Iran: The next steps

The cause is just. Now more people must join it.

UNSC vote on Iran sanctions (photo credit: Associated Press)
UNSC vote on Iran sanctions
(photo credit: Associated Press)
Last week the UN Security Council approved new economic sanctions on Iran for refusing to curb its nuclear weapons program. As we have argued, these steps, watered down under pressure from Russia and China, are unsatisfactory.
Nevertheless, hope should not be lost. A major effort must be made to ensure that the sanctions agreed upon will be enforced. More importantly, now that there is a consensus on sanctions, the US and the EU must go further and hit harder.
Though the new resolution might stop short of shutting down Iran’s financial links to the outside world, it does include a clause urging nations to block transactions that “could” help Teheran’s nuclear program.
Interpreted broadly, this is an invitation to take additional steps against Iran.
Germany and Italy – Israel’s two closest European allies – can take the lead. These two countries have the largest levels of trade with the Shi’ite regime, yet both have already taken major steps to reduce economic ties with Iran.
Italian Foreign Minister Franco Frattini announced in March that his country would block new oil and gas projects in Iran and cut credit insurance for exporters. With the encouragement of German Chancellor Angela Merkel, engineering multinational Siemens, which enjoyed sales worth about 500 million euro a year to Iran, announced in January it would no longer take on new orders from the Mullahled state. German insurance giants Allianz and Munich Re followed suit. German carmaker Daimler is looking to sell off its holdings in Iran, and it has already pulled out of the German-Iranian Chamber of Industry and Commerce.

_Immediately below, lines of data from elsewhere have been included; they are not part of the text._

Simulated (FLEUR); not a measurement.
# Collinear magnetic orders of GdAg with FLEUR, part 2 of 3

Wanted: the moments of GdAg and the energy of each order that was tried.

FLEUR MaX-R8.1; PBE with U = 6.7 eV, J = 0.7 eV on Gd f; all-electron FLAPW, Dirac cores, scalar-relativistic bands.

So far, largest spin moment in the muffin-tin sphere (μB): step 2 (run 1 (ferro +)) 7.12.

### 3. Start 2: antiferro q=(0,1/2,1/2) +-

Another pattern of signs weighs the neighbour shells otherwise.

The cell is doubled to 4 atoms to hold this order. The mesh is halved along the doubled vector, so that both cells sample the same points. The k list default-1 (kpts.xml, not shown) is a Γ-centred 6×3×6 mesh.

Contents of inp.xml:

But much more can be done. Last Wednesday, the same day the UN resolution was announced, The Wall Street Journal reported that Germany’s exports to Iran increased by 48 percent in March compared to the same month last year and by 15% in the first quarter.
Imports rose an astounding 94%.
The figures underscored the difficulties of following through on economic sanctions, even in a country like Germany with political leadership that has been consistently outspoken in support of tough measures against Iran.
Merkel has already indicated that she would need across-the-board backing of the EU to convince her own country’s business sector to take the painful steps needed to cut trade ties with Iran. Matthias Küntzel, an expert on German-Iranian relations, has pointed out that smaller German firms are stepping into the positions being vacated by larger companies.
He recommends additional political pressure on these businesses to stop trade with Iran.
But as long as firms have an economic interest in maintaining ties with Iran, the “top-down” approach in which governments put pressure on businesses will have a limited impact.
A new grassroots initiative by Shai Baaton, an Israeli financial market expert, might help add some bite to the sanctions. Baaton proposes enlisting Israeli firms, rabbis, Diaspora community leaders, youth movements, intellectuals and municipalities to form a “Jewish boycott” targeting firms doing business with Iran. The Kibbutz Movement has already joined the initiative and letters have been sent to President Shimon Peres and 52,000 Israeli companies.
The idea is to create an undercurrent of protest against publicly traded companies that have ignored warnings to cut ties with Iran. Investors in financial markets, wary of companies with business in Iran, would sell their stock holdings, resulting in a sharp fall in prices. The initiative would include non-Jews who recognize that Iran poses a threat not just to Israel but to the stability of the Middle East and to the free world. Initially, three companies have been targeted: Air France and German companies Bosch and BMW.
The initiative has been fittingly nicknamed the “Jewish boycott” as it is based on the very Jewish belief in tikkun olam: that the actions of individuals can bring about positive change in the world.
Last week’s UN Security Council resolution has its faults. But we must be optimistic that it will strengthen the resolve of the US and the EU to take additional steps to stop Iran’s nuclear weapon program and give moral backing to initiatives like the “Jewish boycott.”
The cause is just. All that is needed now is for more people to join it.